Isn't the higher abstraction level much more suited for capturing inputs and uploading them to the GPU? I haven't been following Flux.jl, but I think I greatly prefer improving it as opposed to betting on unified memory (performance cost: unknown) and hoping we don't make things even harder to reason about.
I think that's where we need some empirical testing, to see how likely this really is to trip people up. My feeling is that while those cases are possible, they are going to be much less common than just running a few simple matmuls in a clearly scoped block, which is going to work fine and have far fewer hazards than the current model. The cost of running the experiment seems low for the potential gains -- and we can decide whether to bet the farm on it later.
FWIW what I'm proposing is also significantly different from the CUDA C unified programming model, where CPU and GPU kernels can be pretty freely mixed, and closer to what we have now. Kernels don't have to be allowed outside a cuda
block and scalar indexing can be disabled within it; it can be thought of as simply automating the conversion to CuArray
(indeed that might be one way to prototype it).
Improving Flux is obviously preferable, but I basically think we've hit a wall there. You put conversions in a bunch of places and if it's slightly wrong you go out of memory or get an obscure error. The TensorFlow-style approach takes control of that for you at a very high cost to usability (that's why we're here, after all). Unified memory is the only way I can see to get the best of all worlds, though of course I'm very open to other suggestions.
My issue title was misleading and unclear; unified memory is kind of beside the point here, it's just one implementation of a better CUDA programming model (and possibly not the best one).

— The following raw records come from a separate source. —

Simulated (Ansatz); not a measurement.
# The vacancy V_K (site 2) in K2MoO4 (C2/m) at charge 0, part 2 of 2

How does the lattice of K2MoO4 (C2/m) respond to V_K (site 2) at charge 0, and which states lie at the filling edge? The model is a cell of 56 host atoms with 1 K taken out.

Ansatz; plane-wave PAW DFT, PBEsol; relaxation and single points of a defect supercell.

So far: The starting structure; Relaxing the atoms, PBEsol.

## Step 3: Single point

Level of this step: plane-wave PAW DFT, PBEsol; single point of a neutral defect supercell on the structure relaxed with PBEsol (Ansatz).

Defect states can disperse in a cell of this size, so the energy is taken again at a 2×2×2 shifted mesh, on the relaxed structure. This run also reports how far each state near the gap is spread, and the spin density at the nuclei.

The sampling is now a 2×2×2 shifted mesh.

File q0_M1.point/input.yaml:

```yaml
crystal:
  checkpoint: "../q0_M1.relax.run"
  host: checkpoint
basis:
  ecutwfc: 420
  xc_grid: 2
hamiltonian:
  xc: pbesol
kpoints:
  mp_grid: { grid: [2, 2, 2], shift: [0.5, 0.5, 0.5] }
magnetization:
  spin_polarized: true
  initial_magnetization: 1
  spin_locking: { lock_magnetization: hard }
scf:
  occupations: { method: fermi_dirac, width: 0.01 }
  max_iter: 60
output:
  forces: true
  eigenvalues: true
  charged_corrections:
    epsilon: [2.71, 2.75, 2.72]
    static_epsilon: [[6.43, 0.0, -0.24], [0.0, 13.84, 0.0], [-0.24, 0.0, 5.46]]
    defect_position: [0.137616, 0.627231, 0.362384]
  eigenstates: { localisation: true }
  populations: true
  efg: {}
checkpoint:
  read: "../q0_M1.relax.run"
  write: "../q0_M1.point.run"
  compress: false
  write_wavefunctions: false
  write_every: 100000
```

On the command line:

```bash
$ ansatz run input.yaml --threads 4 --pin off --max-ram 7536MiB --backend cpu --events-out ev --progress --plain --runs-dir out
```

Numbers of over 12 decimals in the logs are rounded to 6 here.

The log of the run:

We discussed this a bit today and came to the conclusion that prototyping this as a simple compiler pass is the right way to try it out. There are various other things – e.g. better array abstractions in Base – that we may need for the full story, but that's a start. I may get time to prototype something soon.
Anyone interested in hacking on this is welcome to reach out and I can help with that too.
Duplicating https://github.com/FluxML/Flux.jl/issues/706 here so that the right people can see it. I think the GPU maintainers generally agree that this is a good idea (please say if not) but we haven't written it down anywhere yet. Ideally we can work out some forward path for putting some effort into this.